Closed bitbank2 closed 4 years ago
@bitbank2 hi please rebase to get the travis CI fixes :)
In general, I think that the state of the art of compilers has advanced a lot since src/assembly.h was written, and it doesn't hurt to check whether these fancy wrappers are still needed. It feels like assuming gcc or a compiler with optimization parity with gcc is not that outlandish.
MULSHIFT32 and MADD64 get sensible results when just coded in C, __builtin_clz uses the ARM clz instruction directly, but __builtin_abs creates a branching form.

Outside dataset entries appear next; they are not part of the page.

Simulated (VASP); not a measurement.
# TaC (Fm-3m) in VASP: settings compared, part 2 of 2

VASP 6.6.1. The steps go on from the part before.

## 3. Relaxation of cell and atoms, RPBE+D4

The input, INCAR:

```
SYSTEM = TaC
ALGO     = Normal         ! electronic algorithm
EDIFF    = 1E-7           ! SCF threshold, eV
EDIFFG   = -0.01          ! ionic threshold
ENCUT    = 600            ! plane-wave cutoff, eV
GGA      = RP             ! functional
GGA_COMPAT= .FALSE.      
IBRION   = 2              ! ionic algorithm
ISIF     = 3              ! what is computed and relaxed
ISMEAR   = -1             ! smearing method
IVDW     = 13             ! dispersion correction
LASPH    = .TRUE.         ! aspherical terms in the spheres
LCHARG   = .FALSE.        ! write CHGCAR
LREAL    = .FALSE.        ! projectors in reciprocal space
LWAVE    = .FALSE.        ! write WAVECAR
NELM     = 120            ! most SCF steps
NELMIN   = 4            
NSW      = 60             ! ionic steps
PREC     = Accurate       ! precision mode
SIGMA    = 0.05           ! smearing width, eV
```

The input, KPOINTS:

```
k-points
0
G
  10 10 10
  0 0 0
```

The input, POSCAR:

Using a Programmer's Delight C implementation for FASTABS gives just 2 instructions, but they're both 32-bits in thumb mode:
int FASTABS1(int x) {
int y = (x >> 31);
return (x ^ y) - y;
}
gives
ea80 73e0 eor.w r3, r0, r0, asr #31
eba3 70e0 sub.w r0, r3, r0, asr #31
Most of the decode time is spent in the PolyphaseStereo() and PolyphaseMono() functions doing 64-bit integer math. The SIMD instructions of the Cortex-M4 take care of most of that, but the 64-bit shift right followed by clip to 16-bits had room for improvement. I added an inline asm function to shave off a few cycles.